Where Hillary Clinton failed, the team of President Barack Obama and HHS Secretary Tom Daschle is determined to succeed—and the political momentum is all on their side.
The last time Democrats led a major push to have the federal government establish universal health care coverage, Ed Gillespie, then an aide to Dick Armey, defined a simple strategy that Republicans could use to defeat the Clinton administration’s initiative.
“We don’t have to tell the American people what’s wrong with this plan, we just have to show them what the plan is,” Gillespie told his fellow Republicans, Armey recently recalled.
On January 26, 1994, the strategy manifested itself when Senate Minority Leader Bob Dole, in his response to President Clinton’s health care–focused State of the Union address, unveiled a chart containing 207 boxes that graphically illustrated the complexity of the proposal drafted under the stewardship of First Lady Hillary Clinton.
“Let me point out some of the new bureaucracies that the president’s plan will create,” Dole explained. “Way up here is the National Health Board. Over here is the Advisory Commission on Regional Variations of Health Expenditures. And here’s the National Institute for Health Care Workforce Development. Now, you and I are way down here, way at the bottom.… [T]he president’s idea is to put a mountain of bureaucrats between you and your doctor.”
Armey, who was chairman of the Republican Conference in the House at the time, says that while it wasn’t easy to defeat the legislation, Democrats shot themselves in the foot by overreaching, and in the end, “Hillary Clinton lamented that they could never get past that chart.”

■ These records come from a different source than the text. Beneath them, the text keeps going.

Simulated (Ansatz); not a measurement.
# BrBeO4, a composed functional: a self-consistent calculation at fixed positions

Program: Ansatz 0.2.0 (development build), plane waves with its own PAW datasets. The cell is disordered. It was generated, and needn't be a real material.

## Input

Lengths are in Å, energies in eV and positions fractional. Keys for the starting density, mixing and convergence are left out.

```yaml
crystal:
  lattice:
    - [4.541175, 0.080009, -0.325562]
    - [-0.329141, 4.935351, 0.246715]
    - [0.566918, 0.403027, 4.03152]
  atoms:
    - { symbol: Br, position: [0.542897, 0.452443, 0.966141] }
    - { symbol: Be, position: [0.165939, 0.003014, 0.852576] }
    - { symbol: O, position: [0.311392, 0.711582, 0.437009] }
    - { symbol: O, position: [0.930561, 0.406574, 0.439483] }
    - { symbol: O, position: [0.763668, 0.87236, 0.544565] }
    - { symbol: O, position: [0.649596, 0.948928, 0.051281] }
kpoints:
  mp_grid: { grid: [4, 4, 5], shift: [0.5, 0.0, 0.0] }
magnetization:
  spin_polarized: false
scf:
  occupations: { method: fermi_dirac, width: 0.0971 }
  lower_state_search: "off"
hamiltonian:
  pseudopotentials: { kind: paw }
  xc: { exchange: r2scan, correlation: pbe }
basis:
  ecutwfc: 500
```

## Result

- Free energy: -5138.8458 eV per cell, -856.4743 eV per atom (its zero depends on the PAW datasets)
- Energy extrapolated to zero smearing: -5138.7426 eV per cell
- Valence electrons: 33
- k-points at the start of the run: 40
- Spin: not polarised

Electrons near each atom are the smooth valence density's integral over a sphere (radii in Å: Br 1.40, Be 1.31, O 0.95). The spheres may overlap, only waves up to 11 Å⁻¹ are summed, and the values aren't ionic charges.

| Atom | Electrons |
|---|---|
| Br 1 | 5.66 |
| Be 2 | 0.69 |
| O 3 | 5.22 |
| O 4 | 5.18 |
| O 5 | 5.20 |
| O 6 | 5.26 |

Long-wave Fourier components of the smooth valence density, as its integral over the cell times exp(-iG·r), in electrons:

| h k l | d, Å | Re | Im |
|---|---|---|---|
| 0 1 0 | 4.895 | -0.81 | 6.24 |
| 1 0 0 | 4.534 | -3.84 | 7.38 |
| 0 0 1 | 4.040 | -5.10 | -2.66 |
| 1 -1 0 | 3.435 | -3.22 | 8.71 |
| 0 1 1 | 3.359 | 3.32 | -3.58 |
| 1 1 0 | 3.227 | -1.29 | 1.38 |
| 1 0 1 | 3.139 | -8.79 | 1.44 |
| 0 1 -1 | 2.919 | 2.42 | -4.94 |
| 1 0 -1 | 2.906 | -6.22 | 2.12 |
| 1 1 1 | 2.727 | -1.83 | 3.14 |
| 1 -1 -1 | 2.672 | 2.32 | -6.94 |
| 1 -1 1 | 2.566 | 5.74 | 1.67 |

But a lot has changed in the intervening 15 years. Americans are as fed up as ever with the state of the nation’s health care system and its skyrocketing costs. Businesses, doctors, and insurers—groups that helped defeat previous attempts at universal health care legislation—have now become active proponents of reform. Democrats have racked up large majorities in both chambers of Congress and have retaken the White House during an economic crisis that has been likened to the Great Depression.
“Democrats are much smarter about how they are going to do it than they were back then,” Armey observed. “I think it represents a very, very formidable task to try to stop it this time around.”
Sen. Jim DeMint (R-SC) also conceded that it would be an uphill battle. “Because of down economic times and the promise of free health care, I think we’re in real danger of losing this,” DeMint said.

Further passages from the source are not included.